> The fundamental basis of any Unix application is the thread or process. (From the Linux OS perspective, threads and processes are mostly identical; the major difference is the degree to which they share memory.)
It's better to be specific in performance discussions, rather than use 'thread' and 'process' interchangeably.
As well as the article mentioned about memory sharing, threads (which are called Lightweight Processes, or LWPs, in Linux 'ps') are granular.
ps -eLf
NWLP in the command above is 'number of lightweight processes', ie number of threads.
Processes are not granular: they're one or many threads. IIRC it can be beneficial to assign threads of the same process to the same physical core or same die for cache affinity. There's all kind of performance stuff where 'threads' and 'processes' do not mean the same thing. Being specific is rad.

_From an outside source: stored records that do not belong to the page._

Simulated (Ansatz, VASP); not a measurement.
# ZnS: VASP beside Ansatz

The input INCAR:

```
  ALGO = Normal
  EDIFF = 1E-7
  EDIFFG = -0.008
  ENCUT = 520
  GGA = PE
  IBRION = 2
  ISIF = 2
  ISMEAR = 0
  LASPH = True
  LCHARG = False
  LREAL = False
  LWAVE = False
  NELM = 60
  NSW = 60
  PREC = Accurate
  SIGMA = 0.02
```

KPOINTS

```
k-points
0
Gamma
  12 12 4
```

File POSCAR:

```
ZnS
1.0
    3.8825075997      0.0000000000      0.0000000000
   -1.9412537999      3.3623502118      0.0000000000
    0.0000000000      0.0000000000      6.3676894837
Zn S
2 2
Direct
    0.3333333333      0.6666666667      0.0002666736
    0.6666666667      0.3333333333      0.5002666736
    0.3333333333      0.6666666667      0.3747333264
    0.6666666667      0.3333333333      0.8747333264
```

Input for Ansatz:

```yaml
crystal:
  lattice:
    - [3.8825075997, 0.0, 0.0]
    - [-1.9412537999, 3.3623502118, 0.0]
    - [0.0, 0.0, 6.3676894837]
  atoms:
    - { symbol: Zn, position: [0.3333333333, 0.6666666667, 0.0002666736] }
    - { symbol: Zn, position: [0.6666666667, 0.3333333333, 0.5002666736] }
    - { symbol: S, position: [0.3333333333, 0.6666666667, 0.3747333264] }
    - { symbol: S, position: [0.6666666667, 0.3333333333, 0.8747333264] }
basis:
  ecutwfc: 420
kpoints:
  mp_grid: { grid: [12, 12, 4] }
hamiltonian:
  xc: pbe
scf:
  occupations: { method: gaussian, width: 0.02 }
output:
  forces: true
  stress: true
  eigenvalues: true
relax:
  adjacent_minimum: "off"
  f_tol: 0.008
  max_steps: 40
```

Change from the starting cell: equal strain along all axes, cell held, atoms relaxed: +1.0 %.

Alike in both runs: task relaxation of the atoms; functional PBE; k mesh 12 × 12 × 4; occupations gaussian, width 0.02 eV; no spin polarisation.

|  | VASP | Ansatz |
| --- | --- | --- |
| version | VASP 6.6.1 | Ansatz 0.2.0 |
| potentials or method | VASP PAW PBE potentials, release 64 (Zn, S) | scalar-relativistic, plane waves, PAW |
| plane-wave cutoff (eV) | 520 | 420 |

In Linux, they are both just entries in the process table. They are created by the `clone` syscall, and the "normal" way of creating them share different amounts of resources by _default_.
You're right to say that treating them differently can be beneficial in some situations, but it really depends.
> You can reload configuration multiple times per second (and many NGINX users do exactly that)
I thought this was an interesting remark. Can anyone clue me in to what these "many users" might be doing, that requires them to reload configuration so frequently?
Service Discovery. Dynamically generating routing rules so microservices can have pretty URLs. For example with us when you deploy a new version of a microservice it starts on a random port, registers with Consul on startup and then dynamically regenerates and reloads Nginx.
I know of at least one VPS company that build its load balancer SaaS offering on NGINX and it automatically reloads whenever a node is added/removed.
So I would assume it was that function that would cause such rapid reloads. [e.g. If you had a 50 node pool, you might go +/-5 over a span of a second and change the config 5 times in 1s]
"NGINX’s binary upgrade process achieves the holy grail of high-availability; you can upgrade the software on the fly, without any dropped connections, downtime or interruption in service."
Is this really true? I remember seeing an article[1] recently on using an iptables hack to prevent dropping connections when reloading haproxy. Does nginx actually provide zero-downtime configuration reloads?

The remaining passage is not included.